Reading Basic Japanese Signs

Introduction
Overview
Hiragana and Katagana Character Sets
Modifiers of Basic Character Sets
Some Examples
Confusing Pairs
Kanji
Resources

INTRODUCTION

In a recent (2009) trip to Japan, I decided it would be useful to pick up the basics of Japanese scripts. NOT to speak, but in order to read! NOT to read for understanding (which requires some grammar and vocabulary), but just to read signs (hotel names, street signs, etc), and to make connections to words that I already know in English. Most introductory Japanese websites or books aim to teach you basic speaking, or simple reading for understanding. But what I need is a rather specialized subset of that information. If you have a limited goal like mine, you might find the following notes useful.

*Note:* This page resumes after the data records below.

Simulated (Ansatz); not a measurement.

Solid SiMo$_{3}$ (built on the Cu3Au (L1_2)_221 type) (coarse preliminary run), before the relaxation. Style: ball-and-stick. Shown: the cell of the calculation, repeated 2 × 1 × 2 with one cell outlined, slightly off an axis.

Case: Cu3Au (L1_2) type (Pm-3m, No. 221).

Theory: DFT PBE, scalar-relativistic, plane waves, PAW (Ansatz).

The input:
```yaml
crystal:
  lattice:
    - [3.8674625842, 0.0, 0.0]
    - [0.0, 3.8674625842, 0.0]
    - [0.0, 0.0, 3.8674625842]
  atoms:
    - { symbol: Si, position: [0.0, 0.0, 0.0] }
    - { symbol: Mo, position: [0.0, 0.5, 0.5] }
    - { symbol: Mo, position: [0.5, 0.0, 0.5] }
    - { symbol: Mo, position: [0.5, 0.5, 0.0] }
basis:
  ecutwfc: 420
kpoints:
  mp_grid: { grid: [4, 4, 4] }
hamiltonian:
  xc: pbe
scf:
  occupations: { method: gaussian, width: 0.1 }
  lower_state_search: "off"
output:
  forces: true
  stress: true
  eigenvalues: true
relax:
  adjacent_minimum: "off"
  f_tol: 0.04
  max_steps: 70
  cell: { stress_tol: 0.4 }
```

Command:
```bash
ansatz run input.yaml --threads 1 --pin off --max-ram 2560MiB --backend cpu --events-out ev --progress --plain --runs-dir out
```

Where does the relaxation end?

If we just want to "recognize" signs, we just have to memorize the symbols. Why care about pronunciation? Here are some reasons: you may need to sound it out when asking directions. It would be nice to recognize it when you hear your tour guide say the word. Most importantly, we are often interested in recognizing those words that are non-Japanese (e.g., "terminal", "club") or Japanese words that has entered the English vocabulary (e.g., ramen). In this case, they sound like the English counter part, and you could recognize it by its pronounciation. Of course, our need for pronunciation is less critical than those who must speak the language (in order to be understood).

You might think that in major cities, there would be enough information or signs in English, so it is unnecessary to read Japanese signs. Unfortunately, most maps and signages in Japan are in Japanese with a smattering of English in some major hubs.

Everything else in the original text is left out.